In order to withstand weaker stock and bond yields, a former state treasurer suggested Tuesday a possible policy change for a $30 million pot of investments that helps with hundreds of student scholarships each year and several college endowments.
Administration Secretary Jeb Spaulding, who served as state treasurer from 2003 to 2010, said during a conference call that legislators might want to consider changing the trust fund’s payout structure.
Spaulding said when the state started the higher education trust fund there was $6 million in it. But now that the fund has reached $30 million, due in large part to estate tax surpluses, Spaulding suggested reducing the current 7 percent.
When the fund was created in 1999, the state included a provision that payouts could never cut into the principal. But if the payout percentage were changed, the state could pay out a new distribution total, even if there’s a low return on investment and a full distribution would affect the principal, according to members of the PreKingergarten-16 Council higher education subcommittee.
The idea is that because the fund is larger now, and if the subcommittee is comfortable with how the fund can perform over time, the group might not want to worry as much if one year’s payout temporarily cut into the principal.
Spaulding suggested he wasn’t necessarily endorsing the idea but was presenting it as an option for the subcommittee to consider. The change would require legislators to modify the statute.
Vermont Student Assistance Corp. President and CEO Don Vickers, a subcommittee member, said the idea had merit. He said after the meeting that the change could reduce volatility in the number of grants available for students.
The subcommittee discussed the issue by phone Tuesday, moving themselves closer to a decision next year about whether the fund should continue to pay out 7 percent each year.
For the last 12 years, the fund has generally paid out 7 percent annually through stock and bond returns. Despite that success, Deputy Treasurer Stephen Wisloski said simply giving out the return each year is what financial professionals call “bumping along the base.”

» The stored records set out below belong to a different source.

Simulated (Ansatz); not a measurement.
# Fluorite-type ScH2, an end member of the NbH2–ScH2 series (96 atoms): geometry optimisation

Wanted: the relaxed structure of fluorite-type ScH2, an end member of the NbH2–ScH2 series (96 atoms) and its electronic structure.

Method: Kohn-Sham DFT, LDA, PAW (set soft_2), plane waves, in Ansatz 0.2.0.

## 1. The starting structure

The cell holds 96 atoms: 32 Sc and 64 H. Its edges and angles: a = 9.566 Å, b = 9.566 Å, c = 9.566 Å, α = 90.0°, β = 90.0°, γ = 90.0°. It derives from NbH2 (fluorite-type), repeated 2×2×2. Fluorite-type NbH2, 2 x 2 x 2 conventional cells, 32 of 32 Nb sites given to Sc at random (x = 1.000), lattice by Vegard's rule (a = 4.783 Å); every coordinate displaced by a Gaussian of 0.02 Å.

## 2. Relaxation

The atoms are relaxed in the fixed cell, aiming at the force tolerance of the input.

Five percent of the fund is automatically distributed each year between the University of Vermont, the Vermont State Colleges and the Vermont Student Assistance Corp., all for direct student financial assistance which cannot be offered in the form of loans. Two percent goes to UVM and the state colleges for endowments, which can support anything from building projects to additional scholarships.
But projections say for at least three years beginning in 2015, the fund’s endowment payout will be reduced. For the next five to seven years, forecasters expect returns will be closer to 4 percent each year.